When Paul Manafort first joined the Trump campaign, many of his close friends could envision this day as it would unfold, more than two years later.
They told me months ago that they could long foresee the chain of events: how taking a job with the Trump campaign would bring media attention to Manafort’s sordid past as a consultant in Ukraine, how scrutiny of his career would inevitably pique the interest of the feds, how an investigation into his financial dealings would end badly for him. And end badly for him it did—a guilty verdict on eight counts of tax and bank fraud, and years in prison awaiting him.
It all raises a question, and it is the question that gets asked about Manafort more than any other: Why didn’t he cut a deal with the government? Why did Manafort place himself in a position almost guaranteed to maximize his pain and suffering?

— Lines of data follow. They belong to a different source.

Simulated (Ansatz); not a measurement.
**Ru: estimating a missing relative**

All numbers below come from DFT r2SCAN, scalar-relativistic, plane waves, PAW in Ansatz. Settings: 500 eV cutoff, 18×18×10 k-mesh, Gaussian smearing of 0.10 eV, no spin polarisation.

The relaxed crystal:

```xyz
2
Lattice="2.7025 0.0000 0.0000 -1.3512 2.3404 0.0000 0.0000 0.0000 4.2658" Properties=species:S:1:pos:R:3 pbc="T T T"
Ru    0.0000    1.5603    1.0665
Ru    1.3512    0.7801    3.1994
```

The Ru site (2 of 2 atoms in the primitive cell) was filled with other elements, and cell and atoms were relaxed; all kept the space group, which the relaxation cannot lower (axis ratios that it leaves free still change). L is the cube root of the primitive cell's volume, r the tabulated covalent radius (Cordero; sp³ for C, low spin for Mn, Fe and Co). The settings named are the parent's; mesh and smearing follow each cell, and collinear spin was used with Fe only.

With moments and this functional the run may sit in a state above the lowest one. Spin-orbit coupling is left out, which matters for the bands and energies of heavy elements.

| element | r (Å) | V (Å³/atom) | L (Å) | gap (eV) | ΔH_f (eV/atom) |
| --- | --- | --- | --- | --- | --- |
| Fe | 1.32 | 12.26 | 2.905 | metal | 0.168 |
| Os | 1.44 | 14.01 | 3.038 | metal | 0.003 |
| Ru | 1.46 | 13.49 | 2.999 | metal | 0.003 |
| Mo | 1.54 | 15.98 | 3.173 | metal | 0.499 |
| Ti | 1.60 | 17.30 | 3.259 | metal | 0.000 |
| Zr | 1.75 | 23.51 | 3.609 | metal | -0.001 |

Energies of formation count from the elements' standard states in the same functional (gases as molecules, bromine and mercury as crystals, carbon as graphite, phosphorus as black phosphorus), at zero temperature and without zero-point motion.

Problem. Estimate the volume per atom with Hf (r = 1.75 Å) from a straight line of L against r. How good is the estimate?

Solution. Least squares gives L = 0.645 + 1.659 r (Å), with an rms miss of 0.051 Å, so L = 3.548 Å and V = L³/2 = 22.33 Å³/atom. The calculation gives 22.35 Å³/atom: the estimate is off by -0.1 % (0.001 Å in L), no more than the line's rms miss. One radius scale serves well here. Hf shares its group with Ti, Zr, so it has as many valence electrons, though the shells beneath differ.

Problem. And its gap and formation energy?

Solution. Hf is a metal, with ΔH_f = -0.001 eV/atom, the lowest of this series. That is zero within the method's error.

As a political consultant, Paul Manafort crafted narratives for his clients. He would take, say, a Ukrainian gangster and manage to depict him as a pillar of stability; he would portray an African dictator as an avatar of liberty. In his own life, Manafort showed a similar ability for bending reality to suit his own preferences and interests, for inhabiting a narrative of his own creation. He accumulated expensively tailored suits and properties, even as his finances deteriorated. According to text messages sent by his daughter, he apparently persisted in an extramarital affair, even after his family caught him in the act and he agreed to sever ties with his mistress. His political career and personal life were of a piece. In both realms, he consistently operated with impunity. As his former colleague Riva Levinson wrote in a column for The Hill this week, “Manafort ‘was the master of his own universe,’ meaning he did what he wanted, when he wanted. I don't think he ever believed the rules applied to him.”